Basically, familiarise them with as much as possible so they feel they are ready and when the time comes it is not totally new to them, they will know what to expect.
2. Set up a morning routine and practise it
Over the summer you might have had lots of relaxed, lazy mornings but once the school begins they need to be organised, out the door and at school on time. The early mornings can be really hard after summer so make sure that you start this at least a week before school begins again so your child can get used to it. As with the bedtime routine:
- Agree the tasks, the order and their timings. Less is more here - try not to have too many tasks in the morning. Do whatever can be done the night before such as laying out their clothes, preparing their packed lunch etc.
- Write or draw up what you have to do so you all know the drill.
- Practise it a week before school starts so you are ready and able to stick to it once the term begins.

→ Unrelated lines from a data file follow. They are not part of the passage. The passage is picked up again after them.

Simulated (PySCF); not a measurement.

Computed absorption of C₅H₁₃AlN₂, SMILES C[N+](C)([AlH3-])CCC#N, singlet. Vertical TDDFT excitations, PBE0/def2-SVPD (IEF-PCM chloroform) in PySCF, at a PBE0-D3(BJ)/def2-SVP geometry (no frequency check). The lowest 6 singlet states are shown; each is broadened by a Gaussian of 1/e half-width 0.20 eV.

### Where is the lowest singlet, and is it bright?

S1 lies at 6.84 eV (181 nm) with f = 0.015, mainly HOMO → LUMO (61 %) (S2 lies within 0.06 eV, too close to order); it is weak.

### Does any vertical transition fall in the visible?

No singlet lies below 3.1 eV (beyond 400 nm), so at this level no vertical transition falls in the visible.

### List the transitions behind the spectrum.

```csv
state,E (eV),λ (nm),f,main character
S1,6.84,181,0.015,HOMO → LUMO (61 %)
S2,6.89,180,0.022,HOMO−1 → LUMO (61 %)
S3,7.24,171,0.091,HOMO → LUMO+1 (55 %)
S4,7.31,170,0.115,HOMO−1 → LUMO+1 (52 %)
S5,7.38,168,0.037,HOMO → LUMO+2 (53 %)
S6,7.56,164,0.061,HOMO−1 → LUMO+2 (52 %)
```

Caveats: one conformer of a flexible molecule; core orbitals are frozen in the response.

3. The importance of sleep
If your child goes to school well rested, they are more likely to cope with the challenges of the day as they come up, be able to socialise well and be ready for learning and new information. At least a week before school starts, get your child into a good bedtime rhythm for term time:
- Sit together and agree on the new bedtime routine; it is so important that your child is part of this plan so they feel it is theirs and that they have some level of control.
- Talk about what tasks they need to do as part of their routine: go upstairs, have a bath, put on their PJs, brush their teeth, bedtime story etc.
- Then agree on the order and timing of each of these task
- You can create a chart or poster with images - CLICK here to sign up to receive free routine images.
- Then implement it at least a week in advance so your child is used to it by the time school starts.
4. Make sure they go to school happy, relaxed and confident
Remember that a good morning starts the night before:
- Help your child get organised in advance: this will make the morning less chaotic, avoiding nagging, tears and guilt! Get their uniform ready, homework in their book bags, PE kit packed, water bottle filled and snacks in the fridge.
- Try not to be a DO-er for your child. I know it is always much easier and quicker to do it yourself but support them to become independent by ‘allowing’ them to do it, with your support. Going to school prepared and organised will help them to fully focus on the day ahead.
- Bedtime routine - kids need sleep: have a bedtime routine that makes it very clear when it is time for them to go to bed.
- Stick to your morning routine, as agreed: don’t let yourself or them get distracted.
- Make time for a healthy breakfast: eating a good breakfast together is a great way to start the day and provides energy to get through the morning. Try to avoid lots of sugar at breakfast. Agree on what’s for breakfast the day before so it’s not a big panic in the morning. We used to say Friday was for pancakes for instance, and whatever we were having we always planned our breakfast and set out what we could the night before.
And remember: mornings are ONLY for getting up, getting ready, eating and getting out the door!
5. Homework routine: depending on after-school activities, make a plan of when, where and how the child will do their homework. Get them involved and ask them when it suits them, where they want to do it and what works best for them.
You know your child, do they need to come home, have a rest and a snack, and can they have a bit of screen time, OR do they need to get their homework over and done first?
6. Make time to listen: going back to school can be hard and really tiring so we need to be there to listen, when they have something to tell us. Make sure you have at least 10 minutes of ‘Special-Time’ every day alone with your child, where you give them your full attention. This will give you a chance to learn more about your child’s school experiences, good and bad.
I know this can be hard (and you may have been at work, too) when you are tired and have chores to do. But really try to be conscious of the fact that this will be time well spent. You will be able to pick up early issues that can be solved straight away. Also, it is wonderful to be part of your child's day by listening to and hearing about all the small but important things your child has experienced.
7. Make sure your child has some ‘headspace’ every day: school can be pretty full on, so it is important that they get some time to relax without pressure and expectations, time to just chill. Again, know your child: what helps your child to relax and recharge their batteries? Being outside relaxing with a book or running around in the garden, watching some television, time in their room alone etc.
Awareness: there are so many amazing after school activities that our child can get involved with but be wary of filling their day to the brim. A child can’t function in the long run if they are on the go all the time, they need time every day with nothing planned and nothing to do. When they have ‘nothing’ on, that is when they get creative and have time to think and recharge.
8. Don’t drill your child for answers at the end of the day: rather than ask, ‘What did you do at school today?’ (which most likely will invite the answer ‘nothing’ or ‘can’t remember’), try this:
- Tell me two things that happened at school today
- What was the best part of your day today? This also helps them to focus on what went well and not merely the ‘bad’ parts of school!
This can be a great bedtime activity or in the car on the way home. Maybe you can start telling them about your day, and they will join in and tell you about their day.
It is important to encourage your child to feel excited about school, so start to talk positively about the experience and slowly get your child ready.